Snowplow-emr-etlrunner exit code 3 on empty input bucket

#1

When snowplow-emr-etlrunner finds no new files to process in aws.s3.buckets.raw.in, it returns exit code 3 and logs to debug: “No logs to process: No Snowplow logs to process since last run”.

I am running snowplow-emr-etlrunner as a step in a bash script in a cron job. The script starts with “set -e” so that if any step fails (exit code != 0), subsequent steps will be canceled. In the case of no new data, I would like for the wrapper script to continue and run the other steps.

I can wrap the call to snowplow-emr-etlrunner in a conditional so it will ignore exit code 3 and keep running if there is no new data; but before I do that, thought I would check here to see if

  • Is there a way to configure snowplow-emr-etlrunner so it will return 0 on empty input buckets?

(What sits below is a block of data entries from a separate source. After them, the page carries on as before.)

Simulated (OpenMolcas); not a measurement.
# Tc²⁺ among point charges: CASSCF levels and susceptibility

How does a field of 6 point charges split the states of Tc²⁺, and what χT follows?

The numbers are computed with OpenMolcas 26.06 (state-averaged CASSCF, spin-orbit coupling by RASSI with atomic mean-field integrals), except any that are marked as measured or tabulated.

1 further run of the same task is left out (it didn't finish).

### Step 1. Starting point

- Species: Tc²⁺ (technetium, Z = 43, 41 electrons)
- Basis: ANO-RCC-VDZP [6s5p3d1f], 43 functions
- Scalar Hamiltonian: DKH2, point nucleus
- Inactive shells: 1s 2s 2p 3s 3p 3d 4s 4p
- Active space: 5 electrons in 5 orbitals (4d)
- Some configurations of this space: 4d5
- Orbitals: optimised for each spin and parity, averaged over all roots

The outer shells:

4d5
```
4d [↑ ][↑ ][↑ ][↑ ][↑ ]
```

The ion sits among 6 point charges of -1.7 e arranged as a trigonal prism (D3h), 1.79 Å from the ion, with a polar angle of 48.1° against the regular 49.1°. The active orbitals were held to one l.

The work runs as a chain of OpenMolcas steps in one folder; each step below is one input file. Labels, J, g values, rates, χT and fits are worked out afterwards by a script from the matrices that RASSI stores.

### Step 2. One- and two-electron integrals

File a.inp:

  • Are there other conditions that lead to exit code 3 that are less innocuous?

#2

Hi @wleftwich,

As per https://github.com/snowplow/snowplow/blob/master/3-enrich/emr-etl-runner/bin/snowplow-emr-etl-runner, the only reason for exit code 3 is no data to process in input S3 bucket.

Cheers,
GE

#3

Thanks @grzegorzewald.

In case it’s useful to anyone else, here is how I trap exit code 3.

#!/bin/bash

set -e
# Do various things, exit if any command returns != 0

set +e
./snowplow-emr-etl-runner run -c config.yml -r resolver.json -n enrichments -t targets -l lockfile
ret=$?
if [ $ret -ne 0 -a $ret -ne 3 ]
then 
	exit $ret
fi
set -e
#4

@wleftwich, we use Factotum internally. It provides a dedicated property, terminateJobWithSuccess, not to raise an exception on the exit codes (other than 0) you provide with it. The idea though is the same as in your shell script.

There are other exit codes you might consider:

  • 3: NoDataToProcessError
  • 4: DirectoryNotEmptyError
  • 17: LockHeldError

You can find them in the code here.